(trigger warning: suicide)
David Lowe: I had very little to do with pokies until I got a call from a friend in 2001. The news was shocking. Our mutual friend Matt had taken his own life. Another shock followed – Matt had been a poker machine addict. He didn't seem like the type. But what is the type?
Turns out, there is no type. Anyone can become a problem gambler, and pokies are particularly dangerous, because they're everywhere.
New South Wales has the highest density of pokies in the world. The machines are designed to be addictive. Gamblers who spend enough are given free drinks and food, special attention. In darkened rooms, time becomes meaningless.

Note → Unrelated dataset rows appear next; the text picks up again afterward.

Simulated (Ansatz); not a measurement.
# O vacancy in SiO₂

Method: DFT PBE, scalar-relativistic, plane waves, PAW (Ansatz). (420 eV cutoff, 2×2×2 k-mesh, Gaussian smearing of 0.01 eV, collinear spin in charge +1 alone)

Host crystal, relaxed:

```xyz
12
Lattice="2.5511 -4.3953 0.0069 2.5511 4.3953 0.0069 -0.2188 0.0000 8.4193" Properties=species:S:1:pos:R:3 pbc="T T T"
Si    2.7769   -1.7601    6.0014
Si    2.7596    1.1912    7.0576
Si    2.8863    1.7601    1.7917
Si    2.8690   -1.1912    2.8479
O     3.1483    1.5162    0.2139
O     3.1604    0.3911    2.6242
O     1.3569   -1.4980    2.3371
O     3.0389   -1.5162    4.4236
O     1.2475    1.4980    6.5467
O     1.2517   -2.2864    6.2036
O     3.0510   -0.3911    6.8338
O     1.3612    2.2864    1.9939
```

Some people are comforted by the idea that the industry is a tax on 'stupidity', but some of the most serious pokie addicts are far from stupid.
My friend Matt
My friend Matt was a talented actor who loved Shakespeare. He lived in a beautiful place by the sea, with a supportive partner and family around him. He had a job, responsibilities, things to look forward to. He understood maths and fractal geometry. He had always been a bit of a risk-taker, but he didn’t seem to fit the stereotype of a pokie addict.
The thing is though, there is no typical profile, there are just factors that raise your risk. Things like winning the first time you gamble, living in a poor socio-economic community, having a family history of problem gamblers, and the big one: having access to poker machines.
Matt didn’t tell any of us, his friends, about his pokie problem, but he did tell his family, and he took steps with them to try to save himself. He wanted to move the whole family to an outback community where there were no pokies. He arranged for his partner to look after their money. He got himself excluded from every venue that would let him in the community where he lived.
Unfortunately, that wasn't enough.
One day when he was alone and feeling low, he found some money that had been hidden for a family holiday and took it to the only venue in town that refused to exclude him. Having lost it all on the pokies, he returned home and took his own life. He left a note with one word: ‘Sorry’.
The ripples from this event have continued to travel outward. Sadly, Matt’s story is far from unique. It's been estimated that for every problem gambler, the lives of seven others are drastically effected.
In spite of all the horror stories, the pokies industry continues to grow in Australia. State governments are the greatest pokie addicts of all. The machines brought in $1.45 billion of NSW tax revenue in 2016/2017, and that figure is rising. Unfortunately the costs to families, and society at large, are far higher, and when pokies have taken the life of someone close to you, the issue acquires a whole new meaning.
Welcome to the Machine short film and beyond
Recently we made a short drama about pokies called Welcome to the Machine. Set slightly in the future, it's the story of Clara, a woman who happens to walk past an AI poker machine, and becomes enmeshed. The film explores the psychological Achilles heel that afflicts so many people who get addicted to pokies – the feeling of winning when you're actually losing.
(trigger warning: video with poker machine addiction as theme)
I'm now developing a long form drama (TV mini-series/streaming web-series) telling the story of Matt's pokies battle. My hope is that people will be touched emotionally, beyond the statistics. This will help change the dominance of pokies in Australia and prevent more tragedies like Matt's.